United States Court of Appeals
For the District of Columbia Circuit

No. 00-5362

September Term, 2000
00cv01688

Federal Trade Commission, Appellant

v.

Heinz, H.J. Co. and Milnot Holding Corporation, Appellees

Before: Ginsburg, Tatel, and Garland, Circuit Judges

Order

Upon consideration of the emergency motion for an injunction pending appeal and to expedite appeal, the responses thereto, and the reply, it is

ORDERED that the motion for an injunction pending appeal and to expedite appeal be granted for the reasons stated in the accompanying memorandum.

The briefing schedule and oral argument date will be set by separate order.

Per Curiam

No. 00-5362, Federal Trade Commission v. Heinz, H.J. Co., et al.

MEMORANDUM

The Federal Trade Commission (FTC) seeks emergency relief to enjoin, pending an expedited appeal, a merger of two of the three principal manufacturers of jarred baby food--H.J. Heinz Company and Milnot Holding Corporation, the parent of Beech-Nut Corporation. The district court denied the FTC's request for a preliminary injunction, which would have stayed the transaction until the Commission completed administrative proceedings to determine whether the merger would violate the antitrust laws. Under the FTC Act, the Commission is entitled to such an injunction "[u]pon a proper showing that, weighing the equities and considering the Commission's likelihood of ultimate success, such action would be in the public interest." 15 U.S.C. 53(b). We conclude that the FTC has satisfied this Circuit's requirements for relief pending appeal of the district court's denial of the requested injunction. See Washington Metro. Area Transit Comm'n v. Holiday Tours, Inc., 599 F.2d 841 (D.C. Cir. 1977); D.C. Cir. Rule 8(a)(1).

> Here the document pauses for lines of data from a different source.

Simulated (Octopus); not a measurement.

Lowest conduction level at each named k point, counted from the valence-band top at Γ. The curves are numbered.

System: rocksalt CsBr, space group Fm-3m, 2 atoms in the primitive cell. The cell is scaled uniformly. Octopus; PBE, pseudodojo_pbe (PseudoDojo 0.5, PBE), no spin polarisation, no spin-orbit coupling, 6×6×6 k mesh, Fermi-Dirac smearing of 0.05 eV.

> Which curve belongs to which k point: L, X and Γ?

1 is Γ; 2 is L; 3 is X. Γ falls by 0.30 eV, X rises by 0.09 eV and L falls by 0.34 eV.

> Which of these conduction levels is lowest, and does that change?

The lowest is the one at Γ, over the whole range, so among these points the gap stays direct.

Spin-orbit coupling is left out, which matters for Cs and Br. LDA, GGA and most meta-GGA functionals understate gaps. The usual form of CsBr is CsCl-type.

The FTC has demonstrated a substantial probability of success on the merits. A merger is unlawful under Section 7 of the Clayton Act "where in any line of commerce ... the effect of such acquisition may be substantially to lessen competition." 15 U.S.C. 18. The parties agree that the relevant product market is jarred baby food. Gerber Products Company, which has enjoyed a dominant market share for 40 years, currently has approximately a 65% share. Heinz, which is the largest producer of baby food in the world, has 17.4% of the U.S. market, while Beech-Nut has 15.4%. The Herfindahl-Hirschman Index (HHI) for the industry, prior to the merger, is 4775--indicative of a highly concentrated industry. See FTC v. PPG Indus., 798 F.2d 1500, 1503 (D.C. Cir. 1986); U.S. Dep't of Justice & FTC, Revised 1992 Horizontal Merger Guidelines 1.51 (rev. 1997) [hereinafter Revised Guidelines]. The merger of Heinz and Beech-Nut will increase that HHI by 510 points. This creates, by a wide margin, a presumption that the merger will lessen competition at the retail level. See Revised Guidelines 1.51 (stating that HHI increase of more than 100 points, where post-merger HHI exceeds 1800, is "presumed ... likely to create or enhance market power or facilitate its exercise"); see also United States v. Baker Hughes Inc., 908 F.2d 981, 983 & n.3 (D.C. Cir. 1990); PPG Indus. 798 F.2d at 1503 (holding that pre- and post-acquisition HHIs lower than those at issue here "entitle the Commission to some preliminary relief"). Moreover, it is indisputable that the merger will eliminate competition between the two merging parties at the wholesale level, where they are currently the only competitors for what the district court described as the "second position on the supermarket shelves." See also 9/21/00 Closing Arg. Tr. at 31 (district court statement that "I can't disagree with the Commission's position that Heinz and Beech-Nut are competing and that a merger of the two companies will end that competition"). Nor are the usual rebuttals to a prima facie case available here. The district court found that new entry is "difficult and improbable," and that neither appellee is a "failing firm." As far as we can determine, no court has ever approved a merger to duopoly under similar circumstances.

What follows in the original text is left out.